Problems
Elections are approaching in Problemland! There are three candidates for president: \(A\), \(B\), and \(C\).
An opinion poll reports that \(65\%\) of voters would be satisfied with \(A\), \(57\%\) with \(B\), and \(58\%\) with \(C\). It also says that \(28\%\) would accept \(A\) or \(B\), \(30\%\) \(A\) or \(C\), \(27\%\) \(B\) or \(C\), and that \(12\%\) would be content with all three candidates.
Show that there must have been a mistake in the poll.
You are creating passwords of length \(8\) using only the letters \(A\), \(B\), and \(C\). Each password must use all three letters at least once.
How many such passwords are there?
How many numbers from \(1\) to \(1000\) are divisible by \(2\) or \(3\)?
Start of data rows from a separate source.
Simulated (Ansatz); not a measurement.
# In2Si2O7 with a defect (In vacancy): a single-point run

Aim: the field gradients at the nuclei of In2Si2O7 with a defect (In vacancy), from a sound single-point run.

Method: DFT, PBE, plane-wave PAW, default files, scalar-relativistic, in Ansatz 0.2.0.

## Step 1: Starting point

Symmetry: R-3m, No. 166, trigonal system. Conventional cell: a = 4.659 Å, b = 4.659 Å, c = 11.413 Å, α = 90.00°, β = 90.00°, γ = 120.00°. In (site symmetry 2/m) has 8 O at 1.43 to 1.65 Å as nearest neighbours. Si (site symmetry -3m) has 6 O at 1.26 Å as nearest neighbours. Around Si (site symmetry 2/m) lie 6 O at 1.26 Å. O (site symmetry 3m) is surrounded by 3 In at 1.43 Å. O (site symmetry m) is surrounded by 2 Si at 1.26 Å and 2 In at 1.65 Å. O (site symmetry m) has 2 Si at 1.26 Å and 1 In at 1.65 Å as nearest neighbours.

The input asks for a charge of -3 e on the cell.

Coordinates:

The inclusion-exclusion principle is an immensely useful counting tool. This stems from the intuitive idea of overcounting and undercounting.
Suppose there are two properties \(A\) and \(B\) that some objects may or may not satisfy. Let us say that there are \(a\) objects with property \(A\) and \(b\) objects with property \(B\). We can ask, “how many objects have at least one of the two properties?"
If the objects can have either property \(A\) or \(B\), but not both, then \(a+b\) is correct count. However, if objects can have both property \(A\) and \(B\), then \(a+b\) counts those with both properties twice. In the picture below, objects are represented as red dots and the number indicate how many times we have counted the objects in that region.
Let the number of objects having both properties be \(x\). Here we are clearly counting these object twice. To get the correct count, we need subtract \(x\). So the total number should be \(a+b-x\).
Let us also think about what may have if we have three properties \(A,B,C\). Let us say that there are \(a\) objects with property \(A\), \(b\) objects with property \(B\) and \(c\) objects with property \(C\). The number \(a+b+c\) again overcounts. By how much? Drawing a cartoon picture is again helpful.
Let \(x\) be the number of objects with property \(A\) and \(B\), \(y\) the number of objects with property \(B\) and \(C\), \(z\) the number of objects with property \(A\) and \(C\). As before, we want to subtract \(x\) to correct for the number of objects with property \(A\) and \(B\). Similarly, we should subtract \(y\) and \(z\). So is \(a+b+c-x-y-z\) the correct count?
Here run into the opposite problem. We are not counting the number of objects with all three properties. Here is a cartoon for \(a+b+c-x-y-z\):
Let \(w\) be the number of objects with all three properties. The correct count is \(a+b+c-x-y-z+w\).
Of course, we do not have to stop at three properties! However, the formulas become longer to write down. The important part is to understand when you are overcounting or undercounting and how to correct for them. For the moment, let us have a look at some examples, which should make the reasoning and formula easier to digest.
Three kinds of cookies are sold at a store: dark chocolate \((D)\), raspberry with white chocolate \((R)\) and honeycomb \((H)\). Here is a table summarizing the number of people buying cookies this morning.
| \(D\) | \(R\) | \(H\) | \(D, R\) | \(D,H\) | \(R,H\) | \(D,R,H\) | |
|---|---|---|---|---|---|---|---|
| Number of people | 16 | 16 | 10 | 7 | 5 | 3 | 1 |
The column with label \(D,H\), for example, means the the number of people who bought both dark chocolate and honeycomb cookies.
How many people bought cookies this morning?